Eigenvalue problem for a p-Laplacian equation with trapping potentials

TL;DR

This paper investigates the eigenvalue problem for a p-Laplacian equation with trapping potentials, establishing existence, non-existence, and blow-up behavior of ground states depending on a parameter, with explicit thresholds and rates.

Contribution

It introduces explicit thresholds for the existence of ground states in a p-Laplacian eigenvalue problem with trapping potentials, and analyzes their asymptotic behavior and blow-up rates.

Findings

Existence of ground states for parameter a in [0, a*)
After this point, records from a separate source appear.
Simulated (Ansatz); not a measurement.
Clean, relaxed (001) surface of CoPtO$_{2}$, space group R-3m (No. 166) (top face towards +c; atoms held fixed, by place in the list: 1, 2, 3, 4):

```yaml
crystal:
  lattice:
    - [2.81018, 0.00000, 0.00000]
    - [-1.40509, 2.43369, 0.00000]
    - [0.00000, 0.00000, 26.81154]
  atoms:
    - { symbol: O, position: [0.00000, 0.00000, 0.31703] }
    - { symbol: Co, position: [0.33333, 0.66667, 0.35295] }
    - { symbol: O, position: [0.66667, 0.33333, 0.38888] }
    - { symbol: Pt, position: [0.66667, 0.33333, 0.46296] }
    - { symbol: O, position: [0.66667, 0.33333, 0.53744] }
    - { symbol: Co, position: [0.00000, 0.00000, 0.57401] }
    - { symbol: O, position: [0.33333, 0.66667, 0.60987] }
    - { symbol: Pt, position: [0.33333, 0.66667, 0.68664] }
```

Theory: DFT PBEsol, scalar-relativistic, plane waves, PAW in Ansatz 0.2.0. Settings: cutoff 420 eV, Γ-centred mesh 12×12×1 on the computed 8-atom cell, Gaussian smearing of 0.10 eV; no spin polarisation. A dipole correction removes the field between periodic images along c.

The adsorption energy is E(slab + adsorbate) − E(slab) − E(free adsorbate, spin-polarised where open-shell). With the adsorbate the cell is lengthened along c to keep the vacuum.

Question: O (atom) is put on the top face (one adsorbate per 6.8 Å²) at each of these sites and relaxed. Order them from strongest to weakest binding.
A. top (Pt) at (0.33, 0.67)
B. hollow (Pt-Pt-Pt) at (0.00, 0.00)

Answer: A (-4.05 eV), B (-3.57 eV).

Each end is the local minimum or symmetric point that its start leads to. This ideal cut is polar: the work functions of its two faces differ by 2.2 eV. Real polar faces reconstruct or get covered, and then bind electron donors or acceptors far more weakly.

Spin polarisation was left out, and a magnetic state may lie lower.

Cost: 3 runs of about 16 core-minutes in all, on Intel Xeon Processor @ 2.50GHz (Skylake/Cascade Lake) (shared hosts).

Non-existence of ground states for a ≥ a*

Ground states concentrate and blow up near minima of V(x) as a approaches a*

Abstract

Consider the following eigenvalue problem of p-Laplacian equation \begin{equation}\label{P} -\Delta_{p}u+V(x)|u|^{p-2}u=\mu|u|^{p-2}u+a| u|^{s-2}u, x\in \mathbb{R}^{n}, \tag{P} \end{equation} where $a\geq0$, $p\in (1,n)$ and $\mu\in\mathbb{R}$. $V(x)$ is a trapping type potential, e.g., $\inf\limits_{x \in \mathbb{R}^n}V(x)< \lim\limits_{|x|\rightarrow+\infty}V(x)$. By using constrained variational methods, we proved that there is $a^*>0$, which can be given explicitly, such that problem (\ref{P}) has a ground state $u$ with $\|u\|_{L^p}=1$ for some $\mu \in \mathbb{R}$ and all $a\in [0,a^*)$, but (\ref{P}) has no this kind of ground state if $a\geq a^*$. Furthermore, by establishing some delicate energy estimates we show that the global maximum point of the ground states of problem (\ref{P}) approach to one of the global minima of $V(x)$ and blow up if $a\nearrow a^*$. The optimal rate of blowup is obtained for $V(x)$ being a polynomial type potential.